Health reform: Are we there yet?

Nancy Pelosi is known around San Francisco — and in a few other spots — as one tough politician. She likes being Speaker of the House, and she doesn’t much like losing. So this week’s do-or-die health reform bill is going to get all the muscle she can manage. It is, Pelosi has declared, “a moral and political imperative.”

Okay, it’s not what we hoped, it’s too complicated and too fraught, it’s going to be full of little gifties given to get votes. If we don’t get something America will be stuck with a non-functional system and millions will remain without health care at all. So I for one am on Pelosi’s side.

The plan is for the House to pass the Senate version and send it to Obama for his signature and enactment. Certain fixes the House is demanding for passage of the more conservative Senate bill will be included in a separate, special measure that will go to the Senate for an up-or-down vote that avoids a filibuster.

But once the House passes the base legislation and Obama signs it, the measure becomes law regardless of what the Senate does.

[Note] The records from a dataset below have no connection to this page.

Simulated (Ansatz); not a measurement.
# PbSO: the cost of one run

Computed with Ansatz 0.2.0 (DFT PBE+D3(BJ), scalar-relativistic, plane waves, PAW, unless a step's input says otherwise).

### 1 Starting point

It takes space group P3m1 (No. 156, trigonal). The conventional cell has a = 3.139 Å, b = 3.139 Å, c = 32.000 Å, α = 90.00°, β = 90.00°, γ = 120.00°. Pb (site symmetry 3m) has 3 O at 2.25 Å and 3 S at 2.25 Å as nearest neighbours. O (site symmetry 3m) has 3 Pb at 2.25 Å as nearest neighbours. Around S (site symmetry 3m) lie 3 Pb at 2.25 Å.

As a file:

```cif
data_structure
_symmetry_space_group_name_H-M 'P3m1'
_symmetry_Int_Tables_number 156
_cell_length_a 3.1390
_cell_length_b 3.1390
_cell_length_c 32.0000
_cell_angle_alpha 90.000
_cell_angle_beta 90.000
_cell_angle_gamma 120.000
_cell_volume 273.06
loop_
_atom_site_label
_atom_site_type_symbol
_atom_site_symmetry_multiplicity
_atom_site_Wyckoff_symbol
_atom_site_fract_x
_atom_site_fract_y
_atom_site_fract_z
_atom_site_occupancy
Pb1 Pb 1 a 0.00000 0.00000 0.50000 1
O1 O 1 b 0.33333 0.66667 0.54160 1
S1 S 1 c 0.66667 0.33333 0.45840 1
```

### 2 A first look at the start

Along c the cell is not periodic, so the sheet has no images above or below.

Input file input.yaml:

Democrats do not yet have the votes in hand and Pelosi will not call a vote until they do. Liberal lawmakers have deep reservations about the Senate bill, and fights over abortion and immigration have yet to be resolved. But Pelosi has set the legislative train in motion, even as Republicans have publicly begun to express doubt that they can stop it.

Pelosi laid down the law to wavering Democrats who are threatening to bolt. “It’s not about abortion, it’s not about immigration,” she said. “The only reason, therefore, to oppose the bill is that you do not support health care reform.”

A lot of people don’t support health care reform. The Republicans, the insurance industry, the anti-abortion folks and the anti-immigration folks and more than a few people who feel pretty much okay with what they’ve got and frankly don’t care a lot about what others don’t have.

But health care reform is a moral imperative.

Pelosi: Dems will have votes to OK health care.

8 responses

  1. Fran, I am not a conservitive or republican and therefore take offense to your assuming that if anyone is unhappy with Pelosi and/or any part of the health reform that we are ALL “anti” everything. I personally don’t like Pelosi because she has a permanent phony,condesending, narcissistic smile on her face,just like used car salesmen,and anyone trusting a used car salesman is a fool. I am NOT anti-abortion, I am anti-“tax payer funded” abortion. I am NOT anti-immigrant,I am anti-“illegal” immigrant. There is a huge difference between the two. By omitting certain descriptive words,like you do, the whole context is altered. You tend to “twist and spin” the content of your sentences to fit your particular agenda,just like ALL politicians do. Did you attend the same 4 year post grad class on how to mislead the public as politicians have ?? I think it’s called “political rhetoric 101”.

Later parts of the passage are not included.